The crucial issue of “deskilling” is also raised here, and Bryan-Wilson rightly talks about the “reskilling” of the artist. The locus classicus for this discussion in art may be found in Ian Burn’s reflection on Conceptual art, “The 1960s: Crisis and Aftermath.” For Burn, the insidiousness of the deskilling of the practice of art “means a rupture within an historical body of knowledge—in other words, a dehistoricisation of the practice of art.”9 Bryan-Wilson does not raise this question in connection with Haacke’s work, nor is Burn even cited on this account. Bryan-Wilson’s discussion of Haacke’s work as an “excess” that resists immediate apprehension by the viewer is little more than a restatement of the (by now) commonplace that Conceptual art, in replacing the art object with a text, forces the viewer to become a reader in the most uncomfortable of situations. Whatever “rupture” Haacke’s 1971 project may have signified is quickly naturalized. Granted, Haacke’s work demonstrates a great deal of research, but the potential shudder it provokes as a piece of amateur muckraking is quickly dissipated by Bryan-Wilson’s claim that Shapolsky et al . . . represents a new skill set “at the level of the artist’s production” (206).
Andre, Morris, and Haacke most likely grasped this truth, but note how the phrase “at the level of the artist’s production” reverberates in the vacuum left by the AWC’s liberalism. Bryan-Wilson remarks repeatedly on the ambivalence that saturated the works of these artists. I would suggest that this ambivalence stems from the fact that their artworks emerged from the world of “insular glamour-glitter careerism” (Ramsden’s pungent phrase) rather than from sociality-practice. Their fatal error was to overlook paradoxes rather than to have integrated them into work. This, according to Ramsden (citing Mao Zedong), is the “unprincipled peace” of liberalism, the surrender to “the dead ‘logic’ of bureaucracy” rather than a truly radical practice.10
To take power seriously is to commit oneself to social conflict. Hundreds of thousands of people on the streets of New York, one million people on the streets of London, hundreds of thousands elsewhere during the February 2003 protests against the threat of a second Gulf War did not stay the hand of the imperial power of the United States and her allies. The political edge of a collective of artists producing work and evading the market did not turn out to be a solution to the social and cultural contradictions gleaned by artists of the 1960s and 1970s. But it was part of the story and one that tends to be reified as “collectivity.” Class solidarity, like “audience,” can be a manic, rational power-construct or the ground for mutual exchange or encounter. For artists like Andre, Morris, and even Haacke, artistic practice speaks for no one in particular; rather, we hear the voice of the “art worker,” or the vox populi of the public sphere. The artist addresses an audience; the audience responds to the spectacle.

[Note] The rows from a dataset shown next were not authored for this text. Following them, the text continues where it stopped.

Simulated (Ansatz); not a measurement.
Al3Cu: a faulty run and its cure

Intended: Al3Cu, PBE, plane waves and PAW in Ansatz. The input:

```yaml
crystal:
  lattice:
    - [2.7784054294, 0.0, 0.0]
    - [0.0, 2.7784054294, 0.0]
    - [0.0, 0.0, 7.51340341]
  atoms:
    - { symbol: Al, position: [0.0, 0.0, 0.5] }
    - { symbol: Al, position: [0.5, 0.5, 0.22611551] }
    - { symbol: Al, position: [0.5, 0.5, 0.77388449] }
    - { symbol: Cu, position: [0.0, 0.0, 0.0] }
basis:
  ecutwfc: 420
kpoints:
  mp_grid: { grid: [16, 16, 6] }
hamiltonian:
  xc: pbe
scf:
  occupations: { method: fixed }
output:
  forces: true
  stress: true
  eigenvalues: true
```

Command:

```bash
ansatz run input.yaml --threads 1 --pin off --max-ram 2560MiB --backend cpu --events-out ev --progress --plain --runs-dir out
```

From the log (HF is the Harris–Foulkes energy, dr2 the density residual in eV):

It would be more appropriate to say that the term “art worker” has little to do with the concept of class as an analytic category describing the relations of social groups within capitalism to the means of production and more to do with a desire to transfer the “status” of the worker onto that of the artist. A bit of rough, if you will; the supermodel photographed against the backdrop of the crumbling inner city. Following Jon Elster, a more robust definition of class is required: “Classes should be defined by what people (in some sense) have to do, not by what they actually do. . . . A self-proletarianized student does not become a member of the working class if the option of becoming self-employed remains open.” Pointing out that such constraints on the definition of class are crucial and have real consequences in terms of social conflict, Elster continues, “We would not expect the agents who have to work or to sell their labor-power to align themselves with non-compulsory workers or sellers of labor-power.”11 The student-worker alliance of May 1968 imagined that good intentions would win out. Closer to home, coalitions focused on single issues evade the problem of class solidarity by assuming common interests that transcend class. We are all concerned about the wildlife of the Louisiana coastline in the aftermath of the Deepwater Horizon disaster, but shrimpers want to get back to work, and fast.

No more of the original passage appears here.